Monday, April 5, 2010

It may not look like much


But this little guy here with the help of a rhyolite flake, a couple mano's, and some FAR just put the breaks on a construction job*. This little rock is a bowl fragment. We think it is the bottom piece of a bowl anyway. This find was very unexpected. The rhyolite flake was imported because there is no source anywhere nearby. And when I say nearby, I mean within a 50 mile radius at least. The mano's (hand stones: formed to fit the hand and has "use" wear, i.e. used to pound and scrape the crap out of stuff)and FAR (fire affected rock, i.e. placed in a hearth to cook the crap out of stuff) was probably local material, but was found in a most unusual place. A shooting range. And a shooting range with people... shooting the crap out of clay pigeons (they never had a chance), and bow-and-arrow! This shooting range is in the middle of El Monte, population 115,965 as of 2000. And next to a major highway. Amazing that even with all the development, a little piece of prehistory is still there.

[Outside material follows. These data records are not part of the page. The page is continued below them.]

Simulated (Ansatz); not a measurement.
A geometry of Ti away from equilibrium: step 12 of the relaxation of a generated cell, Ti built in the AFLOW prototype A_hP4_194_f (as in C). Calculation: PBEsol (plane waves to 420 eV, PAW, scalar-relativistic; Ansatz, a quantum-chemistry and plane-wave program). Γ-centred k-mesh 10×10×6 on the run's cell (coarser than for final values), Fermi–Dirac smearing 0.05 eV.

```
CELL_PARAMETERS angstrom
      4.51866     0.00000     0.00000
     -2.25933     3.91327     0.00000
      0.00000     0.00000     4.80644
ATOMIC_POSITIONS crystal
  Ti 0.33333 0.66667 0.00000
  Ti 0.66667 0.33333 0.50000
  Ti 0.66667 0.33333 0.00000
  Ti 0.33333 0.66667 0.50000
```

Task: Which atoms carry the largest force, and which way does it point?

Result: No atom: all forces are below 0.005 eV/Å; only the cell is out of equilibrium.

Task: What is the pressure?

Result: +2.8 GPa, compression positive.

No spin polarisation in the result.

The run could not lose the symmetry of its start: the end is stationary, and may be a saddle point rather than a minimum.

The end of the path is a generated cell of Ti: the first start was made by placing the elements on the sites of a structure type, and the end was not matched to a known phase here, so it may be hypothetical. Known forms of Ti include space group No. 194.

We found this on my second visit to the shooting range (we had previously surveyed the area twice). We came back at the request of our boss, and with a little more intensive searching, wa la, a site. The site started out as an historic one (European - old glass and ceramics [plates and cups]) and while we were sitting down for break under the transmission tower... "hey that looks like an interesting rock"... "oh wow, is that what I think it is?"... "the client is going to squirt their shorts!"...

And they did. What made it interesting is that this little prehistoric concentration was in the berm of the dirt access road that goes around the transmission tower (big steel electric towers), and this road gets graded probably yearly if not more. So by grading this road over and over and over, eventually exposed this concentration. We will now get to answer the questions of is this just an isolated hearth? Was it all imported and dropped? Is there more beneath the surface? Will I get shot in the ass by a rogue arrow? All will be revealed.

*I feel I need to explain a bit more here. The project in question is a transmission line. The client (who we were hired by) will be dismantling an old transmission line and towers and will be erecting (I knew I could get that word in somewhere) new bigger and shinier ones with more power. They have a right-of-way or easement, in some places. Which means that anything we find within that right-of-way, they have to deal with and manage. Even if it is on private property. The client, not the actual property owners have to mitigate what we have found. Our client has decided that they will replace said tower anyway, so to off-set the fact that they will obliterate the site during construction, we go in ahead of them and do it for them (excavation). This is a state and federal government issue and so the client has to fulfill certain requirements by law (state and federal).

Many people have the misconception that if they have any archaeological site on their property (Indian or otherwise) that if the government or Indians find out about it, that it will get taken away. Not so, peeps. Private property means exactly that, private. I've worked on private property before and I've documented sites on private property. All I have the power to do is make life miserable for those who have an easement or right-of-way through said property. It means an agency/company/whoever won't be able to put a cell tower or road or utility pole in the site. They will now have to find a way around it, or change their plans to avoid it. But the property owner can do whatever they want (nothing, graze cows, blast it to smithereens). Also, if the site is one of a kind or pretty darn cool, then the owners can actually get money from the government (state and/or federal) to protect/preserve it. Pretty sweet, eh?